The device, which is housed in a chip smaller than a grain of rice, enables Internet of Things (IoT) devices to communicate with existing Wi-Fi networks using 5,000 times less power than today’s WiFi radios. It consumes just 28 microwatts of power. And it does so while transmitting data at a rate of 2 megabits per second (a connection fast enough to stream music and most YouTube videos) over a range of up to 21 meters.

The team will present their work at the ISSCC 2020 conference Feb. 16 to 20 in San Francisco.

UC San Diego electrical and computer engineering professor Dinesh Bharadia holds a PCB onto which the WiFi radio is mounted (component underneath the black blob).

“You can connect your phone, your smart devices, even small cameras or various sensors to this chip, and it can directly send data from these devices to a WiFi access point near you. You don’t need to buy anything else. And it could last for years on a single coin cell battery,” said Dinesh Bharadia, a professor of electrical and computer engineering at the UC San Diego Jacobs School of Engineering.

Commercial WiFi radios typically consume hundreds of milliwatts to connect IoT devices with WiFi transceivers. As a result, WiFi compatible devices need either large batteries, frequent recharging or other external power sources to run.

“This WiFi radio is low enough power that we can now start thinking about new application spaces where you no longer need to plug IoT devices into the wall. This could unleash smaller, fully wireless IoT setups,” said UC San Diego electrical and computer engineering professor Patrick Mercier, who co-led the work with Bharadia.

Think a portable Google Home device that you can take around the house and can last for years instead of just hours when unplugged.

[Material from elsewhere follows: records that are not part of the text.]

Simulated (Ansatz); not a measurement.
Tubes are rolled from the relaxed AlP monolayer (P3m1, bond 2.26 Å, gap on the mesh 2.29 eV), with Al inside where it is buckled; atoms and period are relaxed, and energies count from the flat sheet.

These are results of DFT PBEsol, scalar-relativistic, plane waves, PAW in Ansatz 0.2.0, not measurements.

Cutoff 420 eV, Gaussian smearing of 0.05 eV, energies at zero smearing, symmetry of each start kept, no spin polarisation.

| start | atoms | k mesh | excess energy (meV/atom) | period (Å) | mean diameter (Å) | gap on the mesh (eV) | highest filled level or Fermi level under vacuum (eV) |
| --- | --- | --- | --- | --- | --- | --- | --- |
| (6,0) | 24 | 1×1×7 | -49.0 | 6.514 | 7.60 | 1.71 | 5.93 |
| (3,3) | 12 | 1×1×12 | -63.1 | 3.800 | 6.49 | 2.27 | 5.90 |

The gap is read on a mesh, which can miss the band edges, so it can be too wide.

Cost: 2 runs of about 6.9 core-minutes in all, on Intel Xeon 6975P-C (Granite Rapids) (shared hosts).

“It could also allow you to connect devices that are not currently connected—things that cannot meet the power demands of current WiFi radios, like a smoke alarm—and not have a huge burden on battery replacement,” Mercier said.

The WiFi radio runs on extremely low power by transmitting data via a technique called backscattering. It takes incoming WiFi signals from a nearby device (like a smartphone) or WiFi access point, modifies the signals and encodes its own data onto them, and then reflects the new signals onto a different WiFi channel to another device or access point.

Illustration of the backscattering process.

This work builds on low-power WiFi radio technology that Bharadia helped develop as a Ph.D. student at Stanford. In this project, he teamed up with Mercier to develop an even lower-power WiFi radio. They accomplished this by building in a component called a wake-up receiver. This “wakes up” the WiFi radio only when it needs to communicate with WiFi signals, so it can stay in low-power sleep mode the rest of the time, during which it consumes only 3 microwatts of power.

Bharadia (center), with graduate student researchers Rohit Kumar (left) and Manideep Dunna (right), displaying a setup in which the WiFi radio would be backscattering between two WiFi compatible devices.

The UC San Diego team’s improvements to the technology also feature a custom integrated circuit for backscattering data, which makes the whole system smaller and more efficient, and thus enables their WiFi radio to operate over longer communication range (21 meters). This is a practical distance for operating in a smart home environment, the researchers said.

“Here, we demonstrate the first pragmatic chip design that can actually be deployed in a small, low-power device,” Mercier said.

Paper title: “A 28µW IoT Tag that can Communicate with Commodity WiFi Transceivers via a Single-Side-Band QPSK Backscatter Communication Technique.” The student researchers include Po-Han Peter Wang, Chi Zhang, Hongsen Yang and Manideep Dunna, UC San Diego.